Tucson Water temporarily shut down releases this week for the Santa Cruz River Heritage Project for up to three weeks to install mechanical upgrades.

The Santa Cruz River through Tucson’s south side and downtown is dry again — temporarily.

Tucson Water shut down releases this week for the Santa Cruz River Heritage Project for up to three weeks, to install mechanical upgrades for the equipment used to put reclaimed water into the river.

The water utility is installing a new pressure release valve near the point where water is released into the river north of 29th Street.

That’s because as the water release system was configured, whenever the city wanted to reduce flows for any reason, the change in water pressure would cause cavitation to the pipes, which can damage them.

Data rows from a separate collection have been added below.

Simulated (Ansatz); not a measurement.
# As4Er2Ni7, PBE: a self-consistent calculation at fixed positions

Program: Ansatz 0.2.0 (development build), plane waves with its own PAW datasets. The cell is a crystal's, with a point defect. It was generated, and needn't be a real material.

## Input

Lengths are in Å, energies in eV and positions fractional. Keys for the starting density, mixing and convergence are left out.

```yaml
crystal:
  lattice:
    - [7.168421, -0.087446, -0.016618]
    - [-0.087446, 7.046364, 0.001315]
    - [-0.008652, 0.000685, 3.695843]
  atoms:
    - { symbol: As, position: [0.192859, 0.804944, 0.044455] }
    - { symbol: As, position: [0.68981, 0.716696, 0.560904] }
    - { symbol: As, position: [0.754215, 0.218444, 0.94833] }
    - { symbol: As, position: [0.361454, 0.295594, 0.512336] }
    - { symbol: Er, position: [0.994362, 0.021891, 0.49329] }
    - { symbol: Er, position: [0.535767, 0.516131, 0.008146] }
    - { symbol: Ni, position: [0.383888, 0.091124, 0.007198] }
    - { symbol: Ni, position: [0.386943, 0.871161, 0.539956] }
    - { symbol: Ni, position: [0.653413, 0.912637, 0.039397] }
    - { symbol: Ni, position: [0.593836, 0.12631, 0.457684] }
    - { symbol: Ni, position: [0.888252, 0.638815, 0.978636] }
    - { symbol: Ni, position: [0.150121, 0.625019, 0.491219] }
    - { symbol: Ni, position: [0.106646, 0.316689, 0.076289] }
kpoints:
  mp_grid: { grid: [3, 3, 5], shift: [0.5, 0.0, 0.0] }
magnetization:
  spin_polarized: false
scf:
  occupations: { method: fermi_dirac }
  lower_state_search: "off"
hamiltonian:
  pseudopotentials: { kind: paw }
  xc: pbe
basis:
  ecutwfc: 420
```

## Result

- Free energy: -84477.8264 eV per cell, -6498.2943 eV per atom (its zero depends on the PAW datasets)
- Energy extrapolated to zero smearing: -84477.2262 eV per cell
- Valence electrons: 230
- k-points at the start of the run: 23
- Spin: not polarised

The utility will also move a device used to dechlorinate the reclaimed water, again to a spot near the effluent release point, said Tucson Water spokesman Fernando Molina.

That will make it easier and more efficient to restart the system after it’s been shut down, Molina said.

The effluent is always dechlorinated before it’s released into the river channel.

The Heritage Project has been releasing the reclaimed water since June 24, in order to restore some of the riparian habitat that disappeared after groundwater pumping dried up the river in the 1940s and ’50s.

The project will also allow the city to recharge the effluent in a place where the water will be more easy to recover from the aquifer in the future.

Until the releases started, this effluent was dumped into the river at Pima County’s Agua Nueva wastewater treatment plant, where it traveled far downstream of where the city’s wells lie.